In ‘Haywire,’ Kicks and Punches Hit Home

In ‘Haywire,’ Kicks and Punches Hit Home 2012-01-20T09:42:04-06:00

“Haywire,” the sparse, taut action thriller from director Steven Soderbergh, stars a new face: Gina Carano. Although, to perfectly honest, her face is not really the thing that matters in this flick. It’s a pretty face, to be sure, but her fists, thighs, feet, and abs should really get top billing.

Carano is an athlete, a star of Mixed Martial Arts who used to appear on the TV show Gladiators. When she throws a punch, you believe it. When she kicks, you have no doubt the unfortunate man on the other end feels it keenly.
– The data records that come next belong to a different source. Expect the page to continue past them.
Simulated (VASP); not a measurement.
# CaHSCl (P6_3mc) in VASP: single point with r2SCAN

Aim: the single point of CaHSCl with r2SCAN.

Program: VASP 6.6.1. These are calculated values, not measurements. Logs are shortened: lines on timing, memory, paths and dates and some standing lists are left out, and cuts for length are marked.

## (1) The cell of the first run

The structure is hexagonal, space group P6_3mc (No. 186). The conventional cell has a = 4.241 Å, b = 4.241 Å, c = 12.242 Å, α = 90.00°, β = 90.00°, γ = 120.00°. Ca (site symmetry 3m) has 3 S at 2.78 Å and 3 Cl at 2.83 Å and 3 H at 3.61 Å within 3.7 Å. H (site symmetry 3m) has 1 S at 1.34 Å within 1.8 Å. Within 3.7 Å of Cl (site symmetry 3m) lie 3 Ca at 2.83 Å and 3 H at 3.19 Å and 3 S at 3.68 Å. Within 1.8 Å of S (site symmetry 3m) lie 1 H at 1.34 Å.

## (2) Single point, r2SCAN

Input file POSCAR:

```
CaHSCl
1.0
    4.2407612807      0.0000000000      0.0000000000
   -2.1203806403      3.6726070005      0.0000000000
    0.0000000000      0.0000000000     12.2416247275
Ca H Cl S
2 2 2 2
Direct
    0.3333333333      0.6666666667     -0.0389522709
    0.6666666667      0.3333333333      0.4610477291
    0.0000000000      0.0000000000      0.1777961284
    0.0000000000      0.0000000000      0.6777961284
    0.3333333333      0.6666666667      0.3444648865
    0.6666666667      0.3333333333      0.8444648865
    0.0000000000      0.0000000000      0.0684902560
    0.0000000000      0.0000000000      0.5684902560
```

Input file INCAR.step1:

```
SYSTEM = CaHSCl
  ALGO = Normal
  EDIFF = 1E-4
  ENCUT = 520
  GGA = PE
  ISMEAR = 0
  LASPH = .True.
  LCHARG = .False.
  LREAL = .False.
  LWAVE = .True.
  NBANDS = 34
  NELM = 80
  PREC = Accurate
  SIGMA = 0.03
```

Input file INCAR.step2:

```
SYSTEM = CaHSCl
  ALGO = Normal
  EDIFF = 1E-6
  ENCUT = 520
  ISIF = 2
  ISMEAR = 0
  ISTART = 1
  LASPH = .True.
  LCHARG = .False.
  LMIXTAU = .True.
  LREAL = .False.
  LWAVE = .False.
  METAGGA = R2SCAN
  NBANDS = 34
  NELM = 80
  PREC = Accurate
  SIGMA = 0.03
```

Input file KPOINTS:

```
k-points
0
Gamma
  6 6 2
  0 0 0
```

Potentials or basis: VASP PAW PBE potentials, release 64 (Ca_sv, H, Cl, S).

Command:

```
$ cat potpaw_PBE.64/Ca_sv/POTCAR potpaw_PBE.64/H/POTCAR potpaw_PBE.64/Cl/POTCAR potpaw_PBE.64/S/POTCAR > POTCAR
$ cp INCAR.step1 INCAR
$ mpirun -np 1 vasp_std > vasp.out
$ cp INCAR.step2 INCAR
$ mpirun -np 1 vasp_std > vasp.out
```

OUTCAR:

This is pretty much the whole movie, but a true athlete as a female action star is so refreshing, it’s all the movie really needs. As I compared in previous post, the Jolies and Saldanas of the world are fine actors, but their twiggy limbs and frail frames make all that gun-totin’, butt-whompin’, and bad-guy chasing just a little hard to believe.

In “Haywire,” Carano plays Malory, a former Marine that now specializes in the kind of jobs governments and corporations like to hire out and keep secret. As the key player in her company, she runs a job in Barcelona, rescuing a journalist. After breaking up romantically with the leader of the company, she plans to strike out on her own, but her ex has just one more job for her. When things start to not make sense, Malory finds the Barcelona job was more than it seemed and she must now battle her former colleagues.

The plot, however, is just enough to keep the audience interested as Malory visits punishment on big, beefy male after big, beefy male. Channing Tatum, not a small boy, is the first to receive her wrath. Also in the cast are big names like Michael Douglas, Ewan McGregor, and Antonio Banderas.

Like the other kick-heinie woman in theaters now, Lisbeth Salander of “Dragon Tattoo”, Malory stays one step ahead of her enemies. Unlike Salander, however, she knows Mixed Martial Arts.

Carano’s skills and Soderbergh’s direction pair up nicely. Malory is always at a size disadvantage with her foes, and Soderbergh never asks us to believe a 125 pound female can kick a 175 pound male across the room, as some action flicks would do. Instead, she fights hard and with complete commitment. She uses their own weight and size against them, strangles them in headlocks, leverages herself against walls, and generally convinces us that a well-trained woman with determination can hold her own against men.

That’s hard to do.

Soderbergh zeroes in on action, filming some sequences in near real-time, stripping away stylization. He’s smart enough to know that Carano is the attraction and he doesn’t need fancy footwork in addition to her own. The result is gripping and gritty. The plot, however, never comes into full focus. I left the theater unsure exactly who had plotted what against whom.

It doesn’t matter.

The movie satisfies without a coherent plot. It has something to do with that Carano girl.

Rated R, the film has one sex scene, not particularly graphic, some language, and a whole lotta violence.